Alice Hung in Taipei

Taiwan see the Sydney Olympics as their best chance yet for a first gold medal, thanks to debut sports taekwondo and women's weightlifting.

"It is generally believed we are strong in weightlifting and taekwondo. Prospects are quite good," Huang Ta-chou, president of the Chinese Taipei Olympic Committee, told Reuters.

"But it's still too early to say how many medals we can win as the final outcome hinges on many factors."

Since first competing in the Summer Games in Los Angeles in 1932, Taiwan have collected three silver and two bronze medals.

Generous financial rewards will accompany any Sydney medals.

Taiwan offer athletes and coaches a reward of T$10 million (US$333,000) each for an Olympic gold, T$6 million for a silver, T$4 million for a bronze, and lesser prizes right down to a 10th placing.

Medal hopefuls include Li Feng-ying and Chen Jui-lien in the inaugural women's weightlifting event.

Taekwondo is the Korean martial art, but Taiwan are strong in the sport because of Huang Chih-hsiung, Chi Shu-ju and Hsu Chih-ling.

Taiwan are always also competitive in table tennis, and their challenge in Sydney will be spearheaded by women entrants Chen Jing and Xu Jing.

Further lifting medal hopes, Taiwan's weightlifting association quashed a two-year ban on two women who tested positive for drugs. That cleared the way for Chen Jui-lien and Wu Mei-yi to compete in Sydney after months of controversy.

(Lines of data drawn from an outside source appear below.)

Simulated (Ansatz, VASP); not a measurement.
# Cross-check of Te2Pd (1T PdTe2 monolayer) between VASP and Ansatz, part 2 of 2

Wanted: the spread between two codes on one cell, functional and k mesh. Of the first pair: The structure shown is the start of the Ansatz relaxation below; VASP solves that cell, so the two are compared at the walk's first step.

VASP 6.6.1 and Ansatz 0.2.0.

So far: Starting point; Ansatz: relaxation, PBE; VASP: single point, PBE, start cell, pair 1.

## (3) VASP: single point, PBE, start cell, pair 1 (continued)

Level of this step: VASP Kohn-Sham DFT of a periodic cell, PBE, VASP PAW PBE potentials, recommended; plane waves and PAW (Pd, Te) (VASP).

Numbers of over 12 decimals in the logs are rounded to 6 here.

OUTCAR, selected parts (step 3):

Chen, who won gold in the women's 63 kg division at the 1999 World Championships in Athens, had been tipped to bring home Taiwan's first Olympic gold medal.

But Taiwan's weightlifting association, responsible for nominating athletes for the Olympics, suspended Chen from competition for three years after she tested positive for steroids in March.

The suspension included a two-year ban for using illegal drugs and another one-year ban for disobeying coaches.

Then, Wu was suspended for testing positive for using the same kinds of drugs in July.

Doubt was cast on Chen's ban when a special task force led by the cabinet's National Council on Physical Fitness and Sports ruled that the doping test was not conducted according to international standards.

The association reversed its decisions on August 18 -- days before the deadline for the local Olympic committee to finalise the Olympic team -- after Wu's coach made an appeal on the ground that the tests contained "many, many procedural errors".

"We feel it necessary to correct the mistakes," association spokesman Chiu Shui-wen said.